Dark and spicy bar cookies with nuts and raisins.
Course Dessert
Cuisine American
Keyword Hermit Bars
Prep Time 10 minutes
Servings 16


  • 1 cup all-purpose flour 125 grams
  • 1/3 cup packed dark brown sugar 70 grams
  • 1/2 teaspoon baking powder
  • 1/2 teaspoon ginger
  • 1/2 teaspoon cinnamon
  • 1/4 teaspoon cloves
  • 1/4 teaspoon salt
  • 1/4 cup mild molasses
  • 2 tablespoons unsalted butter 28 grams
  • 1 tablespoon vegetable oil
  • 1 teaspoon vanilla
  • 1 egg white large or 2 tablespoons of lightly beaten egg (24 grams)
  • 1/3 cup pecans toasted and chopped (or use walnuts)

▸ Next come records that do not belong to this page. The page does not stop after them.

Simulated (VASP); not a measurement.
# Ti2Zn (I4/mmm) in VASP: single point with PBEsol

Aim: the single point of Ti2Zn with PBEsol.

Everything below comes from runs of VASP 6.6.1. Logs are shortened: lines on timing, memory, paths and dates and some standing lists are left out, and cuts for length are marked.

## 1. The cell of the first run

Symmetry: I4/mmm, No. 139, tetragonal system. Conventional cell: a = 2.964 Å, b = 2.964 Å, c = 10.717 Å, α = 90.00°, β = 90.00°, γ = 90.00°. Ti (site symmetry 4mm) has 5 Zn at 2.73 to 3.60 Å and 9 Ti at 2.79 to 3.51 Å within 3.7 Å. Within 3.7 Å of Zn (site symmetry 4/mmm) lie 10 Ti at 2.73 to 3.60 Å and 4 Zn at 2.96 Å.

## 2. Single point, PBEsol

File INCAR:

  • 1/3 cup raisins plumped and dried OR 1/3 cup dried cranberries


  • Preheat oven to 350 degrees F. Line cookie sheet with parchment or Silpat.
  • Thoroughly stir flour, brown sugar, baking powder, ginger, cinnamon, cloves and salt together in a medium size mixing bowl. Make a well in center of flour mixture.
  • Stir together molasses, butter, vanilla and egg. Pour mixture into well; stir until well mixed. Stir in toasted pecans and plumped raisins or cranberries.
  • Divide mixture in half and shape each half into a 10x2 inch rectangle (approximately). Make sure the rectangles are spaced about 4 inches apart or more on cookie sheet.
  • Bake for 15-20 minutes or until edges seem browned and bars appear set and aromatic. Remove from oven and slide parchment onto a large cutting board. Slice each rectangle cross-wise into 1 ½ inch bars. Let cool completely.